Well, their base are Christian nutcases. And I mean "nutcases" in the nicest way possible -- :)
Anyway, their base are hardcore Christians. So, well, that's it.
I mean, nobody supports their policies.(Because their core policies enrich the top 0.01 percent of the population and harm/hurt the rest. Policies like free trade (albeit it isn't free trade), the free movement of capital and the free import of goods and, lastly, starving the beast. Ya know, we're the beast. And we need to be starved.
A lot have "fallen in love" with Santorum because he's a Bible thumper.
Plus elections and election campaigning are pretty simple: politicians want uninformed voters (about 90 to 95 percent of voters are low information voters) making IRRATIONAL choices. That's how our market system works: we've uninformed consumers making irrational choices. But for markets to work, well, you need informed consumers making rational choices.
It's a curious kind of "Christianity" which consistently preaches a doctrine of hate - hate for gays, hate for women who want control of their bodies and hate for anything and anybody they fear or otherwise don't understand.

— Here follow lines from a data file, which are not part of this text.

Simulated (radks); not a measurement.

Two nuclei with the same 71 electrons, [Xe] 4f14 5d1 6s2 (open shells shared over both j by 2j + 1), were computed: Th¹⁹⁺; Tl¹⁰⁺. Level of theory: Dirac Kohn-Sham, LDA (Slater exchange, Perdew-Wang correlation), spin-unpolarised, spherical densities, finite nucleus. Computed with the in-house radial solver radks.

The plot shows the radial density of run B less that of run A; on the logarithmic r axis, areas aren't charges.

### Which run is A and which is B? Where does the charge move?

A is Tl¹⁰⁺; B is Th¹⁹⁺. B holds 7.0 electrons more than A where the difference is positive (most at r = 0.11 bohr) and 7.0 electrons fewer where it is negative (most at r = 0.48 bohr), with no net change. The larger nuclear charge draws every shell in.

I've said it before and I'll say it again. The American Christian right is every bit as intolerant and extremist as the likes of the Taliban and the Mullahs in Iran. The only difference is that so far the wisdom of the better part of the American people has prevented them from getting their hands on the levers of power. But if that ever does happen, through the agency of the Republican Party, you'll see a theocracy unleashed which will take America back centuries.
I think there are important cultural and political differences between the two groups that would prevent christian conservatives from reaching those depths. Firstly, America places great value on the principles of equality, democracy, and freedom of speech and religion at least in the abstract if not always in the particular. Even with a Rick Santorum presidency and a quiescent Congress these cultural values would prevent a full on regression to the dark ages. You would find increasing restrictions on the reproductive rights of women and a lot more government money going to Christian organizations but not a complete mirror image of a Muslim theocracy.
The other important arresting factor is that the people who fund the GOP and its candidates are the 1%, and they could give two shits about social conservatism. They find it useful to get the Christian conservatives to vote for the moneyed interests in the name of Jesus, but in name only. If these candidates ever starting threatening the bottom line (for example by actually trying to carry out what Jesus said) their corporate masters would quickly find new tribunes with the appropriate interpretation of the gospels.
While America is increasingly becoming an oligarchy, I don't see theocracy as a possibility.
Sanatorum would have no ability to ban porn. This is cheap talk to the base.
....who would shout at him until he did something about it. The worrying thing about Santorum is that he is the real deal - a genuine, dyed-in-the-wool true believer, a fanatic.
At one level that's more admirable than the cynics (I'm looking at you, Newt) who'll say anything to garner votes. But when he says what he says, he truly believes it. That's chilling. And even if, as seems likely, the GOP challenge to Pres Obama is in the end going to be headed by Romney, it won't be easy to forget or ignore that large constituency on the religious right for which Santorum has articulated beliefs, hopes, desires, and, heaven help us, a sense of expectation.
Even from this side of the Atlantic I find that truly terrifying, and I am concerned that an otherwise intelligent man like you seems eager to dismiss it so casually, no disrespect intended.
and its also something he never said
http://www.snopes.com/politics/santorum/taliban.asp
awesome fact checking there from you
He doesn't seem to know that. Just writing the executive fiat could cause trouble for years while the courts bounce it around. Besides; Just making such a stupid statement tells me he's too stupid to be President. & being a radical papist & all, even the klan doesn't want him.
The question was never whether Santorum would be a good president. I think we can dismiss that out of hand. The question was would he (or any president) be able to institute a Christian theocracy. I mentioned the institutional barriers that I see preventing such an occurrence. I fail to understand how recognizing the limits of the presidency is equivalent to dismissing the nastiness of the Christian Right.